I don't know the exactly what happens during the rearrangement. What I do know is that there is an intermolecular reaction that is thermodynamically favorable and which has a low enough energy of activation to occur at room temperature.
The products of this intermolecular reaction are favored because (as you noticed) the tertiary carbocation is more energetically stable. The reason that tertiary carbons are more stable than secondary carbocations is due to the electron donating CH3 groups and also due to hyperconjugation. Delocalization of electrons is stabilizing (that is why resonance is so stabilizing).

[iScience]

hmm.. delocalization of electrons is stabilizing? if we view the electron cloud as a spring system (analogous to einstein solids), then we could say that the resting point is the electron cloud in its normal position (no effect). But when we add something to this system such that the spring gets pulled toward that something and gets stretched (ie delocalized), doesn't this mean a potential energy now exists for the electron cloud getting 'stretched' so to speak? There is a competing energetic result taking place however, and that would be that since the interaction between the electron cloud and the "something" is attractive, the potential is lower.

so the act of stretching the spring increases the potential, but the fact that the force upon the spring is attractive, the potential decreases. which one wins? i think i'll regret asking this question because i need QM to model the situation... but basically my question is: is the result of these two competing effects such that the magnitude of the attractive potential is always larger such that the net potential is decreased?

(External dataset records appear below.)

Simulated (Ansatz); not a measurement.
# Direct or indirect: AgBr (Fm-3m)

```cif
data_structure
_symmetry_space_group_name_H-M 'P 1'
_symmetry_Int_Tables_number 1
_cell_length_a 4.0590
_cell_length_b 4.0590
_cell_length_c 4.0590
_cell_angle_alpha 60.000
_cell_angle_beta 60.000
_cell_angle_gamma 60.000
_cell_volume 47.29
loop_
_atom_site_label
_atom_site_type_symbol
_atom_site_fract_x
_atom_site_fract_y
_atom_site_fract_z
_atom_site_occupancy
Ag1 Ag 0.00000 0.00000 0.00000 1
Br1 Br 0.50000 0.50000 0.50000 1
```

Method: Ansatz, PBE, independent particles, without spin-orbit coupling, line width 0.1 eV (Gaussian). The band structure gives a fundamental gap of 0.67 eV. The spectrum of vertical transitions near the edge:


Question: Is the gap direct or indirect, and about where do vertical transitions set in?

off the side question: if two species are brought close together by attractive interactions, then the potential always decreases. but what if there was some chemical group on a carbon atom. and another species came and attached itself to the same carbon by kinetics or something.. and the original group and the new group repel each other; even if the bond angle between them was allowed to get distorted, the net potential would still increase right?

[danteOne]

I have always thought that the reason delocalization is stabling in terms of the number of nodes. Delocalization = less molecular nodes = lower energy = stabilizing. That is the best answer I can give you because I don't know the exact QM reason for the stabilization.